Adding elements of circuits into other Makerspace projects is a great idea. I did a 3D printing project with Year 4 students for which one student made a mini basketball hoop. She decided to incorporate space for an LED light and battery in her design. This provided the perfect opportunity to take this ‘teachable moment’ and for her to learn a bit about circuits. She then taught others who chose to extend themselves and incorporate LEDs into their own designs.
- Keep it simple. I do recommend products such as Little Bits and Makey Makey but simply wire, batteries and LED lights work really well and can be used to create some amazing things using both series and parallel circuits.
- Empower students by extending them so they can teach others
- Teach the vocabulary around the scientific concept you are teaching as you are teaching it, this way students will make connections and have a deeper understanding about what is happening
- Encourage trial and error and challenged-based learning
These can be used to create so many things! Over the years I have created fruit, wood, human and water pianos as well as dance mats and computer game controllers. They are easy to pick up for students in Years 3 – 6 and are good for younger students in small groups. The only issue with Makey Makeys is the science behind the circuit is a bit difficult to understand and is not as transparent as a simple wire, battery, LED circuit. They are fun though and there are lots of interesting ideas on how to use them on the Makey Makey website.

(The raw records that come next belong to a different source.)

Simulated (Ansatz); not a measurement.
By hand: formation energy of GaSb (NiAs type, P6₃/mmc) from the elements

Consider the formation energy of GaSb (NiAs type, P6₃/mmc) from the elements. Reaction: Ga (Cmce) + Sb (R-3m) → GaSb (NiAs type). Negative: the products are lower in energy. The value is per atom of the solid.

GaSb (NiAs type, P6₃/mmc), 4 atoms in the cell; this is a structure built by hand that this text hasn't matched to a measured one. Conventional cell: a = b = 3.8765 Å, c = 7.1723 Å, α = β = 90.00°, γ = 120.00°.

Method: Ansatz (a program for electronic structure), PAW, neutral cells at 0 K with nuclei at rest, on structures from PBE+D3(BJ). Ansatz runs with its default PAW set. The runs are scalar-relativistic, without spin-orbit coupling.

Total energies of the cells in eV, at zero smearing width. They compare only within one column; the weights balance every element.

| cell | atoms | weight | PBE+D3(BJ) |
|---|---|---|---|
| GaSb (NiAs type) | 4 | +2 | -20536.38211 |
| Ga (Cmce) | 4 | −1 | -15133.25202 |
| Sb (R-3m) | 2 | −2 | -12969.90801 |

Conductive play dough is easy to make and can be used to create squishy circuits. Here is a recipe. If you forget to use the right kind of salt (which I did the first time!) then students can still make the squishy creatures light up using hidden wires.
I have taught squishy circuits with varying levels of difficulty/scientific explanation with Years Prep – 6.
Wearable Tech (Years 5 and 6)
Students created light-up wearable tech designs for our Young Minds of the Future project. Some of these included a light up dress (pictured left) and a jacket for a bike rider with light-up indicator arrows on the back.